There has long been concern about human-bear conflict, especially in the Atchafalaya River basin near the coast. Now, with growing bear populations, government agencies are making sure public safety is their number one priority.

“That’s going to be a never ending battle with any agency that has bears as a responsibility to handle,” Davidson said, “We teach people how to live in proximity with bears.”

Davidson also noted that there are community projects that help fund bear-proof garbage management systems.

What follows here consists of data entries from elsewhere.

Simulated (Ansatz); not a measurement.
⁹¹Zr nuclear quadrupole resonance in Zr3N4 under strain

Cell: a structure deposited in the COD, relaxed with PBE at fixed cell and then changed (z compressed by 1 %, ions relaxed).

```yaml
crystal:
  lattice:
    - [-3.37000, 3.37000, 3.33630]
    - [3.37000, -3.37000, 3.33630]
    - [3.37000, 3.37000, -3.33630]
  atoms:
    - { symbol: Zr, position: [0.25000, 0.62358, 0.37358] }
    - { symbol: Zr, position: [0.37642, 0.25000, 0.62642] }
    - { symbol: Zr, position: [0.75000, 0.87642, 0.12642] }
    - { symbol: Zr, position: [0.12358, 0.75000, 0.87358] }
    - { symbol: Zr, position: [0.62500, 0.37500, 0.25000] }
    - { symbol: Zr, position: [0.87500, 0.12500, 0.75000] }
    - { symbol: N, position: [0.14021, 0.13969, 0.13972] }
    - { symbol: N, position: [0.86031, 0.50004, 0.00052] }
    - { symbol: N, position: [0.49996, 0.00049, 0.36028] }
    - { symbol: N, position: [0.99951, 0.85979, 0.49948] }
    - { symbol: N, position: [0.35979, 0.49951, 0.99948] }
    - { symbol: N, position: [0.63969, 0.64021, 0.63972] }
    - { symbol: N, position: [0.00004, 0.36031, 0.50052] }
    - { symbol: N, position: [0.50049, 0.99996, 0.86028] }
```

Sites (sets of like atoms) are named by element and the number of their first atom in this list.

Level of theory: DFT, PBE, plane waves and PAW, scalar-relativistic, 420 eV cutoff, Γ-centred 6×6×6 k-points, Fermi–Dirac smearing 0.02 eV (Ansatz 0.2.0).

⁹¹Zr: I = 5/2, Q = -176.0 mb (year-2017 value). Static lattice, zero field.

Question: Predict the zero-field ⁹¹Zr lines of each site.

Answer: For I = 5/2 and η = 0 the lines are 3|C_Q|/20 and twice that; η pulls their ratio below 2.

Before the Louisiana black bear can be removed from the endangered species list, it must go through a lengthy process. Now that FWS has proposed the rule in the Federal Registrar, there is a 60-day comment period, during which there will be two public hearings. When the comment period closes, all feedback will be reviewed and FWS will decide whether or not to make the delisting final. If the agency deems the rule appropriate, it will be published in the Federal Registrar and removed after 30 days. Until the 30 days are up, the bear is still protected under the ESA.

Hunting is likely to be implemented sometime in the future, though there are no set timeframes or population criteria to meet before this happens.

“Hunting is a well-documented population management tool,” Davidson said, “It is also well known that hunters are the greatest conservationists out there. So allowing your animal to be an asset to hunters in a state that is mostly privately owned, as a whole, benefits the species.”